It’s a gloomy day in Vancouver and I’m craving the sun-drenched beaches of Spain’s Costa de la Luz. This gorgeous stretch of Atlantic coast runs from Tarifa, Spain’s southern tip, up to the border with Portugal. Its wide sandy beaches are dreamy. Many of them are splendidly deserted. Others are known for their spectacular windsurfing and have a young, fun vibe. These beaches see far fewer tourists than the Costa del Sol, and they are every bit as nice…nicer…shhh. We were there in November, a particularly quiet month—perfect for long beach walks and still plenty of sunshine.
I’m learning how to customize and embed google maps, so lets give it a try. The photos on this post are from day trips that we took from the beautiful white town of Vejer de la Frontera, the perfect base to explore the southernmost section of the Costa de la Luz. The map highlights the spots we visited. Distances are relatively short—it’s only about 60 km from Vejer to Tarifa.

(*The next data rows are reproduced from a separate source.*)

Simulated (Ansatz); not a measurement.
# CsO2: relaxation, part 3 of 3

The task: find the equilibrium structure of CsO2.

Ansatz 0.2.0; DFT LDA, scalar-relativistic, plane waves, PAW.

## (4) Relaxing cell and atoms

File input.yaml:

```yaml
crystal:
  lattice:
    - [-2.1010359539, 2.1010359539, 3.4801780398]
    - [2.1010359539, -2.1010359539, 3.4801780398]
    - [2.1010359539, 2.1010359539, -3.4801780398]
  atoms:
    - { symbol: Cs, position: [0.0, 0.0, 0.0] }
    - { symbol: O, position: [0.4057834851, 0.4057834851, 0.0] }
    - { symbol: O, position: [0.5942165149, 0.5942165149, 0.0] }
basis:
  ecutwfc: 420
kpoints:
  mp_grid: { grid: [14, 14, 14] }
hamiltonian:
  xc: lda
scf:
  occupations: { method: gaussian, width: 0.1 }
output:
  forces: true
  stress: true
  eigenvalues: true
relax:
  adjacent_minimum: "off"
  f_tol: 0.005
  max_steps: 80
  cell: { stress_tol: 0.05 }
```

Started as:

El Palmar is the closest beach to Vejer (about 10-15 minute drive), and it’s a beauty. Its golden sand stretches for a long as the eye can see. The wide beach is backed by low vegetated dunes, which are protected by nice-looking wooden walkways. There are plenty of bars and restaurants across the street but they are all low-rise, casual, surfer-dude type places. I hope it stays this way.
Moving south from El Palmar takes us to Zahora, another swath of perfect sand where the water appears to be a bit calmer. It is bordered on its southern end by Cabo Trafalgar, with its distinctive lighthouse. On the other side of the headland, the beach continues and is backed by the village of Los Caños de Meca. It’s an awesome windswept place that is super popular with windsurfers.
We discovered a gorgeous seaside hike, high up on the cliffs, between the towns of Caños de Meca and Barbate. The 7.2 km Sendero de Acantilado is part of Parque Natural de la Breña y Marismas de Barbate. It’s an easy, wide path that would also be great on bike. We only did a portion of the trail because we didn’t have time to do the 14.4 km out and back. There’s not much public transportation in this area, so unless you can hitch a ride you’ll have to walk back (definitely not a hardship if you have the time). There are several designated entry points to the park along the coastal road. The most dramatic, and highest point on the hike is at Torre de Tajo. The views from the cliffs are stunning.
Continuing south is the fishing village and summer resort town of Zahara de los Atunes. It was pretty dead in November, but judging by the long row of beachside bars and restaurants this looks like it could be a very happening place in season. The beach in town isn’t that special (I’m spoiled), but just a kilometre or two further south, in a very upscale neighbourhood, we stumbled upon a magnificent stretch of sand.
We’re coming up to my favourite beach along the southern Costa de la Luz—Bolonia. This massive crescent of soft sand, lapped by turquoise waves is spectacular. My header photo for this post features Bolonia beach. I was so happy sinking my feet into the warm sand and climbing to the top of the dune at the north end of the beach. The beach isn’t the only thing that’s special about Bolonia. This little village contains the ruins of the most complete Roman town yet uncovered in Spain—Baelo Claudio. The site is really impressive and there is a wonderful visitor’s centre with lots of great exhibits. I can understand why the Romans would have liked this place!
Finally, we’re as far south as we can go, in Spain and in Europe. The characterful old town of Tarifa has an exotic feel (you can see Morocco across the strait) and a youthful vibe owing to its status as a wind and kitesurfing meca. It’s also a yummy place for seafood. I digested my big plate of fried boquerones (white anchovies) sitting on a bench along Tarifa’s narrow isthmus, the defacto dividing line of the Mediterranean and the Atlantic. There, we watched an astonishing display of kitesurfing. Hope you enjoy the photos; I had trouble whittling them down!
If You Go:
- Fall is a great time to visit if you like to have beaches to yourself. Though the water was a tad cold to swim without a wetsuit (for me anyway), the air temperature was in the low 20’s celcius (low-mid 70’s F) when we were there in mid-November.
- We loved our base in Vejer de la Frontera, only 10 minutes from the coast. Check out my post on Vejer and other white towns (including recommendations on places to stay). If you want to be right on the coast, Tarifa would be a fun option.
- Get off the main highway (N 340) and explore the coastal road that connects all the beaches/towns I’ve highlighted (and plenty more that we didn’t get to).
- There’s lots more Costa de la Luz further north; visit the amazing city of Cádiz—full of beauty, history, and gorgeous urban beaches.